Further, just because deflation would be appreciated at the local grocer doesn’t mean it’s necessarily good for the economy’s long-term future. In the meantime, though, deflation seems to be far less horrid than inflation.
Personally, I think the rise of artificial intelligence (AI) could pave the way for deflation at some point down the road. However, until AI really starts to earnings considerable cash flows for firms, 2% inflation (what we’re used to) is likely to become the norm again. For now, consumers will need to live with the scars of inflation, which may take a heck of a lot longer to get used to.
In any case, here’s one TSX stock that’s been a great friend to Canadian consumers (and investors) amid inflation and will likely continue to be for many years to come.
Dollarama: Bang for your buck as inflation’s scars linger
Enter Dollarama (TSX:DOL), a discount retailer that continues to offer great bargains for those seeking great deals and a means to dodge the blow of inflation.
As mentioned previously, inflation has winded down quite a bit of late. However, the scars of inflation will continue to be sore for many consumers over the medium term. What does that mean for the top discount retailer in Canada? Good business over the foreseeable future as the firm looks to expand its footprint and probably continue gains for investors, especially those with DOL stock in their Tax-Free Savings Accounts (TFSAs)!
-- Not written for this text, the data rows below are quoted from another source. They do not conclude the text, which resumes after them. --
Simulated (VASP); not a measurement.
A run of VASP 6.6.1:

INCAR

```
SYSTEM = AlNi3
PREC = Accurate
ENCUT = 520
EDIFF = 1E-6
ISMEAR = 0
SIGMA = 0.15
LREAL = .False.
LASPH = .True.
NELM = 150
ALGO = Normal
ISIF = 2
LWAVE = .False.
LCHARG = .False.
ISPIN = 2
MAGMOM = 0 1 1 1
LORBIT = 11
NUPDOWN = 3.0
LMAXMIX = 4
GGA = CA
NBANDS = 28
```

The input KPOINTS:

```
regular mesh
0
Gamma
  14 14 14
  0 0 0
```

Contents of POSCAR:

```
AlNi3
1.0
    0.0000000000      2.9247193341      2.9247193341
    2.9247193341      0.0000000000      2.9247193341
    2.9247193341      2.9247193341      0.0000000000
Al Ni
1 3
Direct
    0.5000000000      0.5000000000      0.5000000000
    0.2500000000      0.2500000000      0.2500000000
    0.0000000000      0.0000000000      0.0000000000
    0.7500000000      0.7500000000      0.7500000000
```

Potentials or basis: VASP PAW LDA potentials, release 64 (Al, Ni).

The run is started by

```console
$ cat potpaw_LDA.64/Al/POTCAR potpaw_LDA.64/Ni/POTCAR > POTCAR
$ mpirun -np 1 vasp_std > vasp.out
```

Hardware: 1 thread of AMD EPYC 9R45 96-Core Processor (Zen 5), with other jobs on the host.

Dollar stores seem to be a dime a dozen (forgive the pun) in the U.S. market. To truly stand out, a discount retailer needs to be well-run, with some of the best supply-side deals out there. That’s what helps a retailer offer consumers bang for their buck.
As it’s one of the best-managed discount retailers, I continue to view DOL stock as a great buy as it continues its run to new highs. At writing, shares are at new heights, and they’re still a buy. TFSA investors, take notice!